Note: The following blog post originally appeared on January 25th, 2010. I have removed the references to then-current market movements and otherwise cut the article down to the interesting bits. In this case, I have also updated the charts and clarified the text for the additional data we have since then. You can read the original post here.


 

...However, it supports my belief that the slide late last week isn't (yet) the beginning of a slide into oblivion. Also supporting that point, Greece managed to sell €8 billion bonds quite easily today. I don't really understand why it was so easy. I suppose there is a deep reservoir of people who don't want to see a European sovereign go bust - for example, other Europeans - but it isn't as if that 8 billion will carry Greece forever. They are in dire straits, and as I've pointed out here before they can't print money and that fact is what makes a default possible. I do believe this could be the beginning of the end for the Euro, but I don't think that end is imminent. Institutions have selfish memes and tend to protect themselves vigorously. In this case, I suspect that other European central banks, big European investors, European corporate entities...they all have a very strong vested interest in holding the Euro together, and they will do so as long as it is possible. And it will be possible for a while.
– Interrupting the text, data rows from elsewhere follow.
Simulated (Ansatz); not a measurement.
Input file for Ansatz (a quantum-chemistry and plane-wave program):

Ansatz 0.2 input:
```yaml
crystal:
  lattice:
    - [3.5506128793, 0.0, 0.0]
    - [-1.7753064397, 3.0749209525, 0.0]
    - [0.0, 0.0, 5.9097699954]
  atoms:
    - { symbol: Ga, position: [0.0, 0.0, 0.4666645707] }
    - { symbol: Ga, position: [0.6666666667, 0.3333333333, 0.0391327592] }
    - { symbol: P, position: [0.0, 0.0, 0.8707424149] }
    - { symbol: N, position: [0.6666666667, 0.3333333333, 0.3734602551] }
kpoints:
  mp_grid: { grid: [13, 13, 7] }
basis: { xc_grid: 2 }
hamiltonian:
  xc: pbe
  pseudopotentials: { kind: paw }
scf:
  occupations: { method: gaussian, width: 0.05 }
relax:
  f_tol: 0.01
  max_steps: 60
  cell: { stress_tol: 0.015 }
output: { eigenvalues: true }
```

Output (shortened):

An interesting factoid that I saw on CNBC today: of companies announcing Q4 earnings so far, 9% have beaten earnings-per-share (EPS) estimates, but 65% have beaten revenue estimates. What does that mean? I think it means that margins have been lower than analysts expected (although there's a statistical caveat, because the number of misses may or may not correlate to the size of the miss), which means that they're buying business through lower prices or, on the other hand, are holding prices down while input costs rise. One is a disinflationary spin and one is an inflationary spin. The data suggest the latter, as inflation-other-than-housing has been percolating some, but wage growth (a big input) hasn't exactly been robust either. I'll call it a tie on that evidence (with respect to inflation implications), but either way tightening margins are a sign of economic weakness.

But my bigger worry is that some sharper near-term imbalances are brewing. Economic weakness we can work through, if the basic capital markets and economic structures are left in place and government doesn't take too much of the productive capacity of the country (these assumptions are somewhat in doubt these days, but let's look past that). What worries me in the reasonably short-term is that there are some big imbalances that are following on the heels of the imbalances that just blew up...and those just about cracked the edifice of Western civilization.

All of these imbalances are of our own making, but none has been created as fast as this one. I will do my best to explain it, and I hope that somewhere my logic falls down and someone can correct me.

When the government runs a deficit, where does it get the money so that its expenditures can exceed its revenues? It borrows, from essentially two places: domestic savers and foreign savers. In recent years, domestic savings have been low, and the government has financed its deficits more and more with money lured from foreign investors who hold dollars. Because the only reason these folks hold dollars is because we are buying more stuff from them than they are buying from us, we have a trade deficit. If domestic savings is stable, then over time the budget deficit and the trade deficit must equal; but a better way to think of this is that budget deficit = (trade deficit plus domestic savings).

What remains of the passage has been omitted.